All enjoy a position in at least half sun, with reasonably moist but well-drained soil in their early years: once established they can tolerate considerable dryness. Primarily of Asian origin, they are often the stars of English summer gardens, but they do equally well in our Sydney gardens.
Perhaps the most commonly seen, and the first of these shrubs to bloom is Weigela, sometimes known as fairy trumpets (Weigela florida, ht 2.5-3m) with a mass of arching canes smothered in rosy-pink trumpets in late September and October, which are good for picking for a vase. Various hybrids and cultivars are available in flower colours of white and crimson, and with different coloured leaves.
Similarly caney shrubs are mock orange blossom (Philadelphus) and wedding bells or bridal wreath (Deutzia), which begin to flower a little later than the Weigela, in October to early November. All Philadelphus are strongly fragrant, with exquisite large white single, semi-double or double cup-shaped blooms with prominent central stamens. The related Deutzia shrubs have more dense clusters of smaller flowers on similarly arching caned shrubs. Possibly the most robust in our climate is D. scabra, with a sumptuous display of single, star-shaped white blooms (ht 2.5-3m).
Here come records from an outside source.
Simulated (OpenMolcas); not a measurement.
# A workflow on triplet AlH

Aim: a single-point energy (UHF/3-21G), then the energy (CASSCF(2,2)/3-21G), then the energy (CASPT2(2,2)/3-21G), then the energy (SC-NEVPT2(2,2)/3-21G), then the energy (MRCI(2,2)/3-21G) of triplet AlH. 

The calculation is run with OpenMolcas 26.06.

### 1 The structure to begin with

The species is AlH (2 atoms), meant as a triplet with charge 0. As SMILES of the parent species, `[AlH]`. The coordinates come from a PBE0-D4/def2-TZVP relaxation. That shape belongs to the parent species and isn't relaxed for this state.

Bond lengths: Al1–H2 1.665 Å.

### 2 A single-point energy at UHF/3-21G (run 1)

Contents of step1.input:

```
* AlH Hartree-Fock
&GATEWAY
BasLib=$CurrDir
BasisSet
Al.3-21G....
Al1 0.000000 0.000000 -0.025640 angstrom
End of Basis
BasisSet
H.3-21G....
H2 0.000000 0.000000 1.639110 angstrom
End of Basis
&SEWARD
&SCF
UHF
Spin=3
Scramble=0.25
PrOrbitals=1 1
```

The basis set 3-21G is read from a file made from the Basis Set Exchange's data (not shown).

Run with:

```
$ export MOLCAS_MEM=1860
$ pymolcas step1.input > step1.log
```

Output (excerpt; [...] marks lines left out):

All these caney shrubs should be pruned immediately after flowering, by removing up to one third of the oldest, thickest canes at ground level each year, and lightly dead-heading the rest of the flowering shoots, rather than giving a severe all-over haircut, which destroys their intrinsic arching shape. All can be propagated from hardwood cuttings taken in autumn or winter, or softwood cuttings in early summer.